Introduction: Nickel Plating Copper Without Electricity or Activator

Copper can be coated with Nickel using electrolysis(electro plating) or by an electroless process(autocatalytic phosphorus nickel), while the electroless process seems to be quite simple and inexpensive, the fact is that there are many metals like copper that are not catalytic to the process and can not be coated without using an expensive palladium chloride activator solution(palladium is quite expensive).

Enter Contact Plating discovered by Henry Bessemer in 1831 (Graham's Electroplating Engineering Handbook) it fell into obscurity shortly after electroplating became practical, but I still believe the process has merits especially for small/medium copper pieces like jewelr.

What is contact plating?

In Contact Plating we place a noble metal(Copper with a positive standard reduction potential) in contact with a more reactive metal like Aluminum(negative standard reduction potential), in an electrolyte solution of the metal we want to deposit, in this case Nickel Chloride, Nickel Chloride reacts with aluminum creating aluminum chloride and nickel metal(2 Al(s) + 3 NiCl2(aq) = 2 AlCl3(aq) + 3 Ni ) and while Copper is kept in contact with aluminum it's temporarily charged with Aluminums negative reduction potential charge and is electrically coated with Nickel.

Standard Reduction Potentials in Aqueous Solution.

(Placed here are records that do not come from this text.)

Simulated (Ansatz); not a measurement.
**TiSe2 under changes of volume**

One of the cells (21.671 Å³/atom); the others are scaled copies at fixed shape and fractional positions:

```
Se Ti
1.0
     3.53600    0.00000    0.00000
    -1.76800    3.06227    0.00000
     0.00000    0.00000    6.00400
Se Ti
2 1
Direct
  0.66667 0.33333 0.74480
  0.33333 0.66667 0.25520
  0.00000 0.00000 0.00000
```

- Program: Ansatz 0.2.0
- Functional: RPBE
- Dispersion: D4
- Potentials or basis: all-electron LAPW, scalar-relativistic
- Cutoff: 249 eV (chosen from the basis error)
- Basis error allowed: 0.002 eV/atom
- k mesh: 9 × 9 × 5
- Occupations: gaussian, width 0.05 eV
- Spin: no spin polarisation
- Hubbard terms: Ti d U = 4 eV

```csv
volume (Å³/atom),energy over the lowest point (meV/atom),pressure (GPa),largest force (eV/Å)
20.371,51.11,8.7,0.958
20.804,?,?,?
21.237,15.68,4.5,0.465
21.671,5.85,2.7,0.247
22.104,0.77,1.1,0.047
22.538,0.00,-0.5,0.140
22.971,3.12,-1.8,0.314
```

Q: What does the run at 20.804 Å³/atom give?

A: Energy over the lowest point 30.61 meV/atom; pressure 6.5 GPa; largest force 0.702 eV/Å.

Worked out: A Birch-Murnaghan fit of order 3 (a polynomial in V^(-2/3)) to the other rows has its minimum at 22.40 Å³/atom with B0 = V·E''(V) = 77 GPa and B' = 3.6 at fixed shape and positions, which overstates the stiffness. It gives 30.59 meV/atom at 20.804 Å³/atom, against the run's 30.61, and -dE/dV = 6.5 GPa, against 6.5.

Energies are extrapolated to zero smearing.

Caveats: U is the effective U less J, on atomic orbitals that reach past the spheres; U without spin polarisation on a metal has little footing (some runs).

http://www.chemeddl.org/services/moodle/media/QBan...

Step 1: Equipment and Chemicals Need It

1. Heat source to keep electrolytic solution at 80/90 celsius(I used an electric hot plate).

2. Source of Aluminum container(I used a cast aluminum skillet).

3. Nickel Chloride(Saturated solution, one litter).

4. Safety Gear.

5. Pieces to be coated with Nickel(I cut some Copper piping to simulate Copper articles/Jewelry).

Step 2: Nickel Coating

Just heat the skillet and the Nickel Solution and placed the Copper articles(previously polished and properly cleaned and degreased), move/turn the pieces from time to time so they get coated evenly, about 5 minutes for a thin coat, you can leave it longer for a thicker coat of Nickel.